Biokraft's election committee is tasked with submitting proposals for the election of the chairman of the annual general meeting, election of board members, board chairman and auditor. The nomination committee must also propose board fees and other remuneration to each board member as well as remuneration for committee work, auditor's fees and, if appropriate, proposals for a nomination committee for the next annual general meeting.
The nomination committee's proposal for the AGM must be presented in the notice to the AGM.
Members of the nomination committee ahead of the 2023 AGM
At the 2023 annual general meeting, the members of the nomination committee consisted of Olav Sem Austmo (representing Aneo Renewables Holding AS), Jonas Bengtsson, (representing Bengtssons Tidnings AB), Peter Immonen (representing Wipunen Varainhandalta Oy) and Anders Bengtsson, chairman of the board.

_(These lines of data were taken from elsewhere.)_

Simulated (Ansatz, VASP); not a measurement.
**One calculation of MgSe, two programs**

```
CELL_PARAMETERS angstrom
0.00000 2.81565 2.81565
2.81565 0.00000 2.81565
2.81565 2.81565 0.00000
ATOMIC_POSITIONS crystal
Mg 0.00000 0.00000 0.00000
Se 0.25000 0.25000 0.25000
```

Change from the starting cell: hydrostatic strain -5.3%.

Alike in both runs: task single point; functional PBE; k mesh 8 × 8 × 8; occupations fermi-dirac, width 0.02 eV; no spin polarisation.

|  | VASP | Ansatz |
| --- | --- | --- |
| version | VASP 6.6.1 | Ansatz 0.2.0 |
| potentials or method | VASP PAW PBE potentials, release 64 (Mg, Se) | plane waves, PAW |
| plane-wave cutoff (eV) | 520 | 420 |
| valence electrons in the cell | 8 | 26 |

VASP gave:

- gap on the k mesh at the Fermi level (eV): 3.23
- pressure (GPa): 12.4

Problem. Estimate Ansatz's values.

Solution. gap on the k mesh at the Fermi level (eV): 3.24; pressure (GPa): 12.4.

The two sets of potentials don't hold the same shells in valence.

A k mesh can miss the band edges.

Appointment and term of office
The nomination committee shall consist of the chairman of the board and members of the three largest shareholders in terms of votes as of the last trading day in August. If any of these shareholders do not wish to exercise their right to appoint a member of the nomination committee, the shareholder next in line will be offered the right to appoint a member of the nomination committee, etc. If a member leaves the nomination committee before its work has been completed, a representative from the same shareholder may replace the departing member, if the nomination committee deems it necessary. The names of the members of the nomination committee and of the shareholders who have appointed them must be published no later than six months before the annual general meeting.
The nomination committee's term of office ends when the composition of a new nomination committee has been announced.
Board members may be appointed to the nomination committee but shall not constitute a majority of its members. If more than one board member is appointed to the nomination committee, at most, one of them may be dependent in relation to the company's major shareholder. The member who represents the largest shareholder in terms of votes shall be appointed chairman of the nomination committee.
Board members cannot be the chairman of the election committee. If the member who represents the largest shareholder in terms of votes is a board member, the nomination committee must appoint another member as chairman.
If a shareholder who is represented in the nomination committee reduces his shareholding in the company, the member representing such shareholder may resign and, if the nomination committee deems it appropriate, the shareholder who is next in line in voting order shall be given the opportunity to appoint a member instead. If the ownership relationships have otherwise changed significantly before the nomination committee's assignment has been completed, the nomination committee may decide to make changes to the nomination committee's composition.
Changes in the composition of the election committee must be announced as soon as possible.
The election committee's work
The nomination committee meets at least once a year. During 2022, the former election committee had two meetings. Further information about the nomination committee's work is presented in the nomination committee's report before the 2023 annual general meeting.